Britain’s ‘Kitchen Sink’ cinema finds dark new twist

LONDON (Reuters) – British director Paul Wright’s new film “For Those in Peril” pans across a dour Scottish coastal town where madness, tragedy and a feared sea monster lurk close beneath the surface.

It’s a dark tale, typical of a new generation of filmmakers like this year’s Oscar hopeful Steve McQueen, who are taking Britain’s tradition of gritty “kitchen sink” cinema in a stark and sometimes strange direction.

British actors and talent are a familiar sight at the Oscars and on big Hollywood movies, but more artistically challenging, homegrown projects have generally struggled to make waves, even in more accessible European markets.

That is changing, with a rash of new works a world away from mainstream cinema’s depiction of affluent, London-centric life, typified by Hugh Grant and Richard Curtis’s romantic comedies “Four Weddings and a Funeral” and “Notting Hill”.

McQueen, who debuted with his story of the 1970s Northern Irish prison hunger strikes “Hunger”, and contemporaries like Shane Meadows, Ben Wheatley and Lynne Ramsay have a very different take on life in the United Kingdom.

Wright’s hero Aaron, the only survivor of a fishing accident that drowns five young men off Scotland, is steadily alienated and brutalised by the rest of his small village.

Desperate, guilty and unable to remember the accident, he becomes convinced his brother and the other dead were swallowed by a sea monster.

Like Scottish-born Ramsay’s “We Need To Talk About Kevin”, or Wheatley’s 2011 horror movie “Kill List”, Wright gives a tale that might sound ludicrous or extreme roots with his realistic evocation of the setting – in his case Scotland’s cold, austere and Presbyterian east coast.

“It could have been the Disney equivalent. The guy who believes there’s a monster out in the ocean, a cutesy version,” said Wright, 32, who grew up in a small fishing village in Fife, north of Edinburgh.

“But by setting it out in the real world, the extremes become more vivid. Anything out with that world does feel all the more shocking. We were looking to explore the contrasts,” he told Reuters ahead of the release of his feature this week.

The newcomers revel in the realistic detail of Britain’s “kitchen sink” films – a tradition rooted in classics like the 1960 tale of a factory machinist “Saturday Night and Sunday Morning” and more recently Ken Loach’s Scotland-based drama “My Name Is Joe”.

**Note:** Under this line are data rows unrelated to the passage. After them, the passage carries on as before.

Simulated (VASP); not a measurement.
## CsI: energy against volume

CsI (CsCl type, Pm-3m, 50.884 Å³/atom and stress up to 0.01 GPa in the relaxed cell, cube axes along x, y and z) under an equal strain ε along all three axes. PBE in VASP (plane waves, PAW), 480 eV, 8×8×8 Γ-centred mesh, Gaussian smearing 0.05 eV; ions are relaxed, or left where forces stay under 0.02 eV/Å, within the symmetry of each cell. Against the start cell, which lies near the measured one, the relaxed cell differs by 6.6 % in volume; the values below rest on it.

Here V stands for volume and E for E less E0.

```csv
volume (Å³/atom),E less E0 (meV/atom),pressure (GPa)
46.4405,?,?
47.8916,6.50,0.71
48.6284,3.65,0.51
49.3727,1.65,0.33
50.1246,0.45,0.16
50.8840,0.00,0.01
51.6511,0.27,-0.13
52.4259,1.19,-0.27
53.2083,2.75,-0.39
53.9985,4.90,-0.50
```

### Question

But the drift into fantasy breaks that tradition.

Wheatley’s “Kill List” kicks off with a suburban dinner party and ends in scenes of excruciating, occult horror. His “A Field in England”, released earlier this year, mixes magic mushrooms with England’s 17th-century civil war.

“You buy the crazier elements by giving the audience more realism,” the director told British television cinema channel Film4.

“If they start to believe that they’re in a world that’s documentary and real when those things come along, they don’t question them as much as if it starts off really stylised.”

Like McQueen, a visual artist whose “12 Years a Slave” is seen by critics as a leading contender for this year’s Best Picture Oscar, Wright’s film is influenced more by a combination of visual and audio impulses than by other films.

“It was a lot more photography we were using for direct references for scenes, rather than one or two particular films,” Wright said. “We had a scrapbook of a thousand images that individually weren’t direct references but together were the mood of the piece.”

Having moved back to Scotland from London, Wright faces a dilemma next year in Scotland’s vote on whether to break away formally from the United Kingdom after receiving substantial funding from the British film industry.

“It’s quite a good time just now. I’ve always liked Scottish film but there’s a lot of different voices now which I think is a healthy thing.”